Friday 2013-05-24

It's 2013 and we still see bouts of angsty fin-de-siecle show me a non-obvious future complaints about mainstream media. While on the surface these complaints seem valid, there are a couple basic caveats that we have to work through.

1) A lot of movies today are franchise stories and have much historical baggage. E.g. in the latest Star Trek there's a reason that Kirk crawls into the warp reactor to kick it into working shape. With our technological sensibilities, we know that the real 23rd century equivalent would have just sent in a Fukushima-grade fixbot to correctly align the reactor core.

2) Most audiences are not computationally ready. I format my thoughts into a word stream which you can follow in a linear fashion. However, our brains are massively parallel, and we will likely take advantage of that. Showing that future to you today will hurt your brain because without training it's not easy to follow multiple narratives simultaneously. E.g., imagine watching two video feeds: one with rapid fire negotiations dialogue, the other with an FPS view of a building siege in progress and its attendant communication chatter; and both with the accompanying projections of logistics and coordination issues.

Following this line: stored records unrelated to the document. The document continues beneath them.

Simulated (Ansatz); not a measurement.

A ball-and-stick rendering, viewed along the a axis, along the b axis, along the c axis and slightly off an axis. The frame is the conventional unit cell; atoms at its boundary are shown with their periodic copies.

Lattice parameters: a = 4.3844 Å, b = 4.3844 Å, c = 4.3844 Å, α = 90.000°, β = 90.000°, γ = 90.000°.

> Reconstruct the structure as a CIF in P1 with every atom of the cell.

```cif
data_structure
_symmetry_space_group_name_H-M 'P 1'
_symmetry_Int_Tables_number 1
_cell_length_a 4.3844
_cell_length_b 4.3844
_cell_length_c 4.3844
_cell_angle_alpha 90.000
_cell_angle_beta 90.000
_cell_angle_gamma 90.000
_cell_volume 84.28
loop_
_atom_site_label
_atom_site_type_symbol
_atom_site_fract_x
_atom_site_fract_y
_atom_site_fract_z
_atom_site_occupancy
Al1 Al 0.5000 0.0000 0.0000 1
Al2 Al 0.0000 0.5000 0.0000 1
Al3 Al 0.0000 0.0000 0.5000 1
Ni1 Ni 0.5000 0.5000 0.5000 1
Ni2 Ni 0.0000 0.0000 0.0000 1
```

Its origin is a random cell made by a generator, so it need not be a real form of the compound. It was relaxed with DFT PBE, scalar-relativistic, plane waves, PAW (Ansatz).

3) It will break current social conventions. E.g. do you remember the first time you came across someone using a hands-free cellphone? That level of disconcerting is mild compared to watching the interactions of parallel intelligences whose user interfaces have disappeared into their bodies.

Finally, instead of bitching about today's films, go make one; it's not like the costs of making a quick concept movie are prohibitively high.